Carolyn Adolph reports that has some of those knitting stores spinning a sad tale.
CAROLYN ADOLPH: Davis, Calif., had two yarn shops. They were stacked to the rafters with quality yarn. Three years ago shops like these were full of knitters. Now they're gone.
Maria Inglesby closed her Davis yarn shop last September.
Maria Inglesby: So this is one that's more . . . but do you see the colors?
ADOLPH: Can you spin that?
Inglesby: Yes, you can spin that.
Now she sells yarn from her house. She says she knew knitting would fall out of fashion, but not this fast.
Inglesby: The sales were dropping rather rapidly, and when we're sitting in an area where we have an economic contraction and where people are facing debt that they need to take care of, they're not going to invest in yarn. They're not going to invest into a hobby.
The irony is, knitting's boom was actually born in a recession, the one after 9/11. Worried women knit.
The National Needleworkers Association says yarn sales grew by 40 percent a year -- unheard-of. That run-up peaked in 2005. At first there was business for everyone. A lot of neighborhood stores opened up. And a quarter of sales moved to the Internet.
Then customers lost interest.
Some yarn shops are finding a way to survive. Laura and Doug Zander will tell you it's a lot of work. They own Jimmy Beans Wool, a shop in a strip mall in Reno, Nev.
Eighty percent of their business is now online. Jimmy Beans Wool isn't just another Internet retailer. It's a virtual knitting shop, with online tutorials and a toll-free number for human advice. Now they have reviews of knitting gear on YouTube.
[AUDIO FROM JIMMY BEANS WOOL VIDEO:]
LAURA ZANDER Hi, I'm Laura from Jimmy Beans Wool, and I am reviewing the Offhand Designs Zhivago Weekend bag.
Laura Zander says her online customers are busy people. No time for knitting lessons and no time to shop.
Laura Zander: How many people are doing video reviews of products? We have people who just said "It makes you feel like you're in the store."

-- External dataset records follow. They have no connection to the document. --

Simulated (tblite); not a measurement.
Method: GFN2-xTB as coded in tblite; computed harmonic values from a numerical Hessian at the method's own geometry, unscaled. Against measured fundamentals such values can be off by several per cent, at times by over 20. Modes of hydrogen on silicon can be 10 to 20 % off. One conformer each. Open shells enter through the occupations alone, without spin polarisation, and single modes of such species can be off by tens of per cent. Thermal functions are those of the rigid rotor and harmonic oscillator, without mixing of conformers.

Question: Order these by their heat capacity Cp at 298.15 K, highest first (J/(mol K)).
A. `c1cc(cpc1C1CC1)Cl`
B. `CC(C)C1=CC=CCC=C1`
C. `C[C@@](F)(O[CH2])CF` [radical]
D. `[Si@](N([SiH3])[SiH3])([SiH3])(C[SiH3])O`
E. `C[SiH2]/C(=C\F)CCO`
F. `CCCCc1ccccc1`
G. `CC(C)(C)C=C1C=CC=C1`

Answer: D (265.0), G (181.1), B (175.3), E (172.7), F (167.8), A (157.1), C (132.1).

Zander says she pulls Internet clients from New York City and Chicago, where women have big jobs and no time.
ZANDER: If they order it on Saturday, they'll get it on Monday. You know, and the shipping is flat-rate: $4. And then no sales tax. Once they see all of those benefits, then we've got a returning customer.
That's the go-big formula. But are there small-scale business models that work?
Maria Inglesby is trying something new. She travels to where the customers are by running knitting circles. She still tracks down quality yarn for her clients. Now she's paid for her expertise as well.
At a cafe in Davis a dozen women gather around her. And one entire table wants to know how to stitch the end of a sock.
In Davis, Calif., I'm Carolyn Adolph for Marketplace.